Hence, there are inherent dangers due to lack of media diversity, that is, paucity of different views and opinions, and unusual growth of media power through monopolies and oligopolies. Social media, and its algorithms, create a feedback loop that forces us into echo chambers. We see, hear and read about similar issues every hour, day and week. The situation is worse because many owners have cross-media presence, and are vertically and horizontally integrated. They manage newspapers, TV channels, cable networks and websites.

Given these reasons, it is inexplicable why TRAI’s comprehensive and detailed recommendations in 2014 on media and cross-media ownership were put in cold storage. It is equally baffling why the MIB nudged the telecom regulator now to initiate a fresh process to finalize a set of rules and norms for disclosures by media firms, and to put restrictions on market shares. Apart from practical and realistic considerations, politics, business and socio-economic issues may explain the urgent need to delve deep into the same issues again.

The business of clarity

In the 2014 report, TRAI said that TV and print need to follow its recommendations. It laid out disclosures on both ownership (equity stakes) and control (through loans, majority on board of directors, and veto powers) in media and cross-media segments. The proposals spelt out how to calculate market concentration and market shares in each horizontal and vertical segment. There were norms for dilution, if existing market shares of a few players were huge, and restrictions on expansion, if they breached certain threshold limits.

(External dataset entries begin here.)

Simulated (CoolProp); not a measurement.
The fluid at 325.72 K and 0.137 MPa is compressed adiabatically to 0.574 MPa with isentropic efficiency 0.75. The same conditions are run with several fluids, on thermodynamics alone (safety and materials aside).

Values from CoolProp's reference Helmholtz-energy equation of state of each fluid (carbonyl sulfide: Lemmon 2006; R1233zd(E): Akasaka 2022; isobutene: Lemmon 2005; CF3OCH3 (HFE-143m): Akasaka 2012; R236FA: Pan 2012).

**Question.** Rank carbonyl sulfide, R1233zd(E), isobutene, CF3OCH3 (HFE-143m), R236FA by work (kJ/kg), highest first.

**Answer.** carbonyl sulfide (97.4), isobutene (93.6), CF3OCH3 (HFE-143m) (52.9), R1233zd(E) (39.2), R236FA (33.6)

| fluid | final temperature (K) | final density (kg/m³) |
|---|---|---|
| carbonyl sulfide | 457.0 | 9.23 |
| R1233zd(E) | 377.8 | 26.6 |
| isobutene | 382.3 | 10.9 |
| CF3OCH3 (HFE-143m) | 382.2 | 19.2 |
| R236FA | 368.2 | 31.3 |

In its letter to initiate a new CP and further discussions, the MIB sought a clarification from TRAI on media segments. Does including TV imply both broadcasters (news channels) and distributors (cable, DTH and others)? The ministry added that if the disclosures and restrictions were only imposed on the former, the regulator has to define a specific formula to capture the channels’ market shares. Hence, there was ambiguity in the minds of the policy-makers.

The answer to the above question can make or wreck several existing and emerging media business models. In the recent past, Reliance Industries, owned by Mukesh Ambani, unsuccessfully tried to merge its sprawling broadcasting, cable and mobile interests. The Adani Group, owned by Gautam Adani, who recently displaced Mukesh Ambani as the richest Asian, has plans to gobble up media companies in print, broadcasting and TV distribution. The Sony-Zee merger will lead to increased vertical integration in the TV segment.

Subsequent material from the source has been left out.